The government worked desperately to re-group after the International Monetary Fund announced on Wednesday the lender had no immediate plans to approve a disbursement of $1.3 billion in aid seen as crucial to help Argentina avoid default on its $132 billion in debt.
Argentina's Economy Minister Domingo Cavallo continued to show optimism the IMF would grant the disbursement of funds, downplaying the IMF announcement.
"I always fight, and fight, and fight to get the results. So the disbursement, this one or another, or a bigger one, will arrive in an opportune moment," Cavallo said at a news conference before leaving for the airport.
The Economy Minister said he will travel to Washington for a meeting with IMF officials on Friday in which he plans to outline Argentina's economic measures and seek backing for the country's plan.
"In a particular moment, an accord is not reached, but this can be reached some days after, some weeks after. What I can guarantee is that it will be reached and Argentina will resolve its problems," Cavallo said.
President Fernando de la Rua's inability to turn around a nearly four-year recession has hurt his popularity and the government's credibility. Strong criticism of the government's economic policy from both opposition party leaders and members of De la Rua's own party have created heightened uncertainty during his tenure.
In the midst of the crisis, the government came out once again to deny possible resignations by the president or key ministers.
"There are not any resignations of any kind," the president's spokesman Juan Pablo Baylac said.
De la Rua met with opposition leaders, cabinet members, and labor representatives on Thursday as the government analyzed what action to take in response to the IMF's denial of the funds.
"We have worked to inform all of the leaders, there is the (IMF) statement, this is the reality. We will work for the national unity...and show all the country's fronts are working towards the same goals," he told reporters at the Government House.
De la Rua said political leaders should work together to approve spending cuts in next year's budget and legislation to cut federal funding to the country's provinces to show Argentina's commitment to turning around the economic crisis.
In a sign of the difficulties the government faces on all levels these days, Cavallo was forced to cut short an earlier briefing for reporters in Argentina's Government House after his microphone stopped working and could not be fixed.
Argentina's sizeable debt servicing costs and high interest rates have been a "heavy burden" for the country and have created a "crisis of confidence" among investors and consumers that has aggravated the country's economic woes.
Economy Minister Cavallo said he remained confident the government's plan to significantly reduce interest payments through a major debt swap would help solve the country's economic problems.
"We hope in 60 or 90 days to conclude the debt re-structuring, that has already been 50 percent successfully completed, which will leave behind all of these payment uncertainties," he said.

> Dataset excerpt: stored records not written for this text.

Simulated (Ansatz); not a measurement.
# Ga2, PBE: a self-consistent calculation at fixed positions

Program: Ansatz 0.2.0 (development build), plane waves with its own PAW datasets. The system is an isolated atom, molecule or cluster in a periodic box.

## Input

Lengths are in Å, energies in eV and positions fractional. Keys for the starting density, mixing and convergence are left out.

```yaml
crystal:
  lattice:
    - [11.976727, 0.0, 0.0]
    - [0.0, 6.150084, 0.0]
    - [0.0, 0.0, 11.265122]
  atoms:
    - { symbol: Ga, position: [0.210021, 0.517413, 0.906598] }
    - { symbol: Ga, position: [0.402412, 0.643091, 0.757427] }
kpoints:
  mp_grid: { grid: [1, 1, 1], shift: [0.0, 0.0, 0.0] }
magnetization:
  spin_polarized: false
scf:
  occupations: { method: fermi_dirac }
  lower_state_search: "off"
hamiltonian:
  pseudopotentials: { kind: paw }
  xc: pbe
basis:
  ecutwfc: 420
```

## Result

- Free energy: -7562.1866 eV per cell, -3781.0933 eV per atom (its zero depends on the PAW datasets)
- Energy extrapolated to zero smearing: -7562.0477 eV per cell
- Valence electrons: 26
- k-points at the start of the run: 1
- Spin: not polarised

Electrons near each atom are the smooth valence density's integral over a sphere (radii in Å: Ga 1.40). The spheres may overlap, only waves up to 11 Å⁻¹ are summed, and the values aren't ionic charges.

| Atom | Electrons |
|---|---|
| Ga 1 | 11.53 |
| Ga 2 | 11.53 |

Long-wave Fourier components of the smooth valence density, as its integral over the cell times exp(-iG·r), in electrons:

Argentina has swapped some $50 billion in debt with local investors and creditors, which will reduce interest payments by $3.5 billion a year, he said. The government would like to attain backing from multi-lateral lending agencies in order to help convince international investors to participate in a similar planned swap.
Argentina has failed so far to comply with a zero deficit austerity program in which the government vowed to spend no more than it receives in tax revenues. The government enacted the measures in an effort to balance its budget deficit and acquire access to the country's most recent IMF bailout package.
"If we would have complied with the zero deficit plan, this (the IMF decision) wouldn't have happened," economist Roberto Alemann said. The government's failure to eliminate its budget deficit has greatly contributed to investors' lack of confidence and higher interest rates, which have further paralyzed the economy, he added.
The government has insisted the country will not default on its debt obligations or devalue its currency. Argentine officials said even without the IMF fund disbursement the country still had other options available to pay its upcoming December debt obligations.
However, pensioners and state workers complained they had not received overdue pay checks and payments.
A currency devaluation could make Argentina more competitive with neighboring countries, but it would also have dramatic consequences for most Argentines who have debt in dollars.
Argentina's government has stood firmly behind its Convertibility Plan, which has made Argentina's local currency, the peso, equivalent to the dollar since 1991. Analysts believe the country may soon have to ditch the peso/dollar peg plan opting either to formally declare the dollar as the country's currency or devalue the peso.
Many Argentines seem more inclined to accept a dollarization of the economy rather than a devaluation.
"Devaluation would cut me in half," said advertising executive Diego Mendez. "Dollarization would not hurt me because I have all my loans in dollars."
Dollarization could boost investor and consumer confidence, but would force the government into an even more rigid monetary policy, and would not help the country fulfill its debt obligations or balance its accounts.
"You cannot use reserves to pay debt and dollarize," said economist Roberto Frenkel.
International credit rating agencies and analysts questioned whether the country's decision to impose emergency banking restrictions over the weekend did not already compromise the decade old Convertibility Plan.
"Already convertibility does not exist," said Frenkel. Argentina's government was forced to impose strict banking controls last weekend to stop a run on local banks by Argentines withdrawing money as panic over the country's economic crisis deepened. Some analysts argue that after these measures the country is already "virtually" dollarized.
Cavallo announced on Wednesday the country would loosen the controls, allowing Argentines to take out up to $1,000 in one fell swoop from their bank accounts each month. The original measures did not allow Argentines to take out more than $250 a week in cash.
Argentines waited in long lines for hours outside banks in downtown Buenos Aires on Thursday to take advantage of the new limits and find out the implications of the new measures.
"They do not let me take out my salary. The bank is packed, but they do not give you the money," accountant Adriana Villarosa said. She was told in several banks she would not be able to take out over $250 until next week, and added she was worried the government could devalue the currency by that time.
Argentina's unemployment rate has soared to over 16 percent and many workers in the country's informal economy and small businesses fear the new cash limits will make it even more difficult to stay in business and keep their jobs. Many local businesses have already gone bankrupt due to the economic crisis as demand has fallen and high lending rates have made it impossible to
Several protest marches, demonstrations and road-blocks sprang up on Thursday throughout the country in protest of the new banking restrictions and austerity cuts. Protestors threw eggs and stones and doused water and paint on public buildings, scrawling anti-government graffiti on walls and sidewalks in downtown Buenos Aires. Meanwhile, the country's labor unions are planning a strike for Dec. 13 to protest the measures.